At the turn of 50th year of statehood, the biggest challenge before every Gujarati is inventing a new and more relevant identity for the state.

What is Gujarat’s identity?

What does Gujarat stand for? What is Gujarat’s identity? These are seemingly simple but very difficult questions to answer. Probably there will be a myriad correct answers. Ask visitors from other parts of the country and they will go gaga over the state’s roads and infrastructure, warmth of the people and overall sense of security and well-being.

However, all that and much more has been achieved due to adventurous entrepreneurship of a diligent people over centuries. But it was in the 20th century that Mahatma Gandhi added a new dimension to Gujarat’s identity.

However, the first decade of the 21st century has not been kind to the state. Our state has been associated with disasters and blemishes. It was the nerve-wrecking earthquake in 2001, followed by the abominable riots in 2002 which sparked a range of events that beat the state’s much-endeared image.
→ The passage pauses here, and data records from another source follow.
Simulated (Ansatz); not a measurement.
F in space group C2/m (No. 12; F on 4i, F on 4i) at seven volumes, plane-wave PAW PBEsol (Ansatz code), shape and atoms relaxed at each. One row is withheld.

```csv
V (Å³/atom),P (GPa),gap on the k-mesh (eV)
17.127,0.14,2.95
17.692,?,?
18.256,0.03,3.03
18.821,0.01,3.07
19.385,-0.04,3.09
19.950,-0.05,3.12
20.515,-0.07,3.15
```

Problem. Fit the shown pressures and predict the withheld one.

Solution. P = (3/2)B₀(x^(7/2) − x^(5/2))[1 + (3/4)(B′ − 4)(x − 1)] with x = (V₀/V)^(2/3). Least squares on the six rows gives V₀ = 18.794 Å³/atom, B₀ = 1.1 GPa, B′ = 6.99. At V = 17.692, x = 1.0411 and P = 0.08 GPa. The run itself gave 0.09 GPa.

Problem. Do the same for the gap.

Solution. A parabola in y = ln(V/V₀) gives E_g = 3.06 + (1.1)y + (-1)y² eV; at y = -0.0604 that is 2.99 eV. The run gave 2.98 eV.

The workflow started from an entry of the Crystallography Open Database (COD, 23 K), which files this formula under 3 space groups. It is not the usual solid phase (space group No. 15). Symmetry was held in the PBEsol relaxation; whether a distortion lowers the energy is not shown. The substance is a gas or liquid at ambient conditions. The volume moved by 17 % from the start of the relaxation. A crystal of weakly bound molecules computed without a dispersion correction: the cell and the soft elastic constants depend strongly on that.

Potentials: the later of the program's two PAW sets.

At the turn of 50th year of statehood, the biggest challenge before every Gujarati is inventing a new and more relevant identity for the state. Since Gujarati spirit is inclusive in nature, it doesn’t distinguish between ethnic Gujaratis who are Gujaratis by descent and people who have settled in Gujarat by choice. When rest of the country is afflicted by fragmental parochialism, its this multi-cultural society that can shape a new Gujarat by the time the state celebrates 100 years.

Ironically, Gujarat gave Mohammed Ali Jinnah, the founder of Pakistan, who is held responsible for partition and also Sardar Patel who forged a nation out of hundreds of princely states. Of late, it’s Dhirubhai Ambani’s one-man capitalist endeavour that transferred the business-scape of the country and it’s his legacy that has made his son, a Gujarati,  the world’s fourth richest person. So the challenge is  whether we want to continue being identified as entrepreneurs, nation-builders or something else?

We need to emphasise that there is much more to Gujarat than communalism. The perpetrators of riots should get highest punishment, but the punishment of imposing a communal identity on crores of innocent people should immediately stop. Ironically, in the brouhaha over communalism most people forget that it was Gujarati traders who exported Islam to the world’s largest Islamic nation - Indonesia!  We need to commit ourselves to finding a new, lasting and more relevant identity for the state in the next 50 years.